A New “Washington Consensus” is Born

A decade ago, when federal lawmakers on the left and right came together to design and then enact No Child Left Behind, it solidified what was already a “Washington Consensus” in education policy. Its focus was on narrowing racial achievement gaps, its key strategy was federally enforced accountability, and its mantra was “no excuses.”

Today, that consensus is in tatters, what with the testing backlash, the rediscovery of poverty as a major obstacle to achievement, and the Tea Party’s desire to limit Uncle Sam’s authority over the nation’s schools. For these reasons and more, most pundits have assumed that, for the foreseeable future, ESEA reauthorization is impossible. No path to renewal has been made clear.

Perhaps until now. This week has witnessed the emergence of a new Washington Consensus, apparent in President Obama’s education-obsessed State of the Union address, a bipartisan conference call with key Senate leaders, and a supportive column by the country’s most widely read conservative.

The seeds of this consensus could be spotted in the Administration’s ESEA blueprint, release last spring, and in the outline of “reform realism” that we at the Fordham Institute released more than two years ago. This reform realism embraces a “tight-loose” approach to federal policymaking: Let’s be clearer about what we expect students to know and be able to do (via the Common Core State Standards Initiative) while showing more flexibility in how states and districts get there (especially via scaled-back federal oversight of accountability measures). It trades a “tough love” approach to the nation’s worst schools for a “trust but verify” attitude toward all the others.

There are downsides to this formulation. It opens the door to states “leaving children behind,” as they might look the other way when, say, suburban schools fail to effectively educate their minority kids. (That’s why Kati Haycock at Education Trust is pressing against it.) And it doesn’t go far enough to appease some conservatives, who demand nothing short of a block grant to the states. (That’s the line the Heritage Foundation continues to sell.)

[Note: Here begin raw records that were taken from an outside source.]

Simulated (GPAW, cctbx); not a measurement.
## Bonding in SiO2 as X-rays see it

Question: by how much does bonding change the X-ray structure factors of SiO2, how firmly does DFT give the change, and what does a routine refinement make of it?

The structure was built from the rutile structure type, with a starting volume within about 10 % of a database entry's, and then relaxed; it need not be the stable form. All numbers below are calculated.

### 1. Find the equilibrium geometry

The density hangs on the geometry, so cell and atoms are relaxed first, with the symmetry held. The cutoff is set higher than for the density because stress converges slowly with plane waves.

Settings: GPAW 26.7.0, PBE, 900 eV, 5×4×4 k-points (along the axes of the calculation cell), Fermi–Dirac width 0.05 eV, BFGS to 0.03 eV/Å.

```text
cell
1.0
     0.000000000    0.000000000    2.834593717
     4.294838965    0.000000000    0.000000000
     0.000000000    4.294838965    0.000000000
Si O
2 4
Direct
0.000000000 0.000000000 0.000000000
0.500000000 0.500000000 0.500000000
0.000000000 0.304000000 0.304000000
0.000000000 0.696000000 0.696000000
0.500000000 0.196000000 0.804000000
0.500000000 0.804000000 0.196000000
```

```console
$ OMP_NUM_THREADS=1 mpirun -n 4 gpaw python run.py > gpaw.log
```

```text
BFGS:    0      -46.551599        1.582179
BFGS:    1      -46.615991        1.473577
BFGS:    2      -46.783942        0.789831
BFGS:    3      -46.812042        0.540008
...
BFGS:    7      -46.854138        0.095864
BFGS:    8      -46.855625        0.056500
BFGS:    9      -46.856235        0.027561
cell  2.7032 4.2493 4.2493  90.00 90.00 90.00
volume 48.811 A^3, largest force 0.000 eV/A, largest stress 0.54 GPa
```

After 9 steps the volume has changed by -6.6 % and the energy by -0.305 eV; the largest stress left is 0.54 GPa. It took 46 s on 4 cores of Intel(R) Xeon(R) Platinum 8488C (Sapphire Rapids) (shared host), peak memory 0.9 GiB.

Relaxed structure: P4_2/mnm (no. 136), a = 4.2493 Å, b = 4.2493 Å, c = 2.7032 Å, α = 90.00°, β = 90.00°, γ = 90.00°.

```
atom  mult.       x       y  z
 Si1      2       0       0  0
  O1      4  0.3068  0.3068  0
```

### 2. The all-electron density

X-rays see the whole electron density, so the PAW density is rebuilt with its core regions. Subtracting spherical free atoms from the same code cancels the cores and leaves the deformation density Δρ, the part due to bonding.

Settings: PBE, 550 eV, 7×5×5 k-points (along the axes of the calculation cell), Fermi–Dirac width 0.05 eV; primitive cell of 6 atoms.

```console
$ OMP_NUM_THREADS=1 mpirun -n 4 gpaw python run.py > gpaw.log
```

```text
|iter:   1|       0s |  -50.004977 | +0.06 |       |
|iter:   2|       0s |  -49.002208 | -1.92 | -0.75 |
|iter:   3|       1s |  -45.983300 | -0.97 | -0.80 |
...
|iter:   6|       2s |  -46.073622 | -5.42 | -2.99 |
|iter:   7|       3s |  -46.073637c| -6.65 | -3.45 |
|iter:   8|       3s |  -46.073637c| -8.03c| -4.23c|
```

Yet between those two extremes is an emerging center that is both broad and very real, at least along Pennsylvania Avenue, if not totally within the think tanks and advocacy groups. For the “new members” of Congress (not to mention the old), here’s some advice from George Will (the aforementioned influential columnist): You might “decide that the changes Duncan proposes—on balance, greater state flexibility in meeting national goals—make him the Obama administration’s redeeming feature.”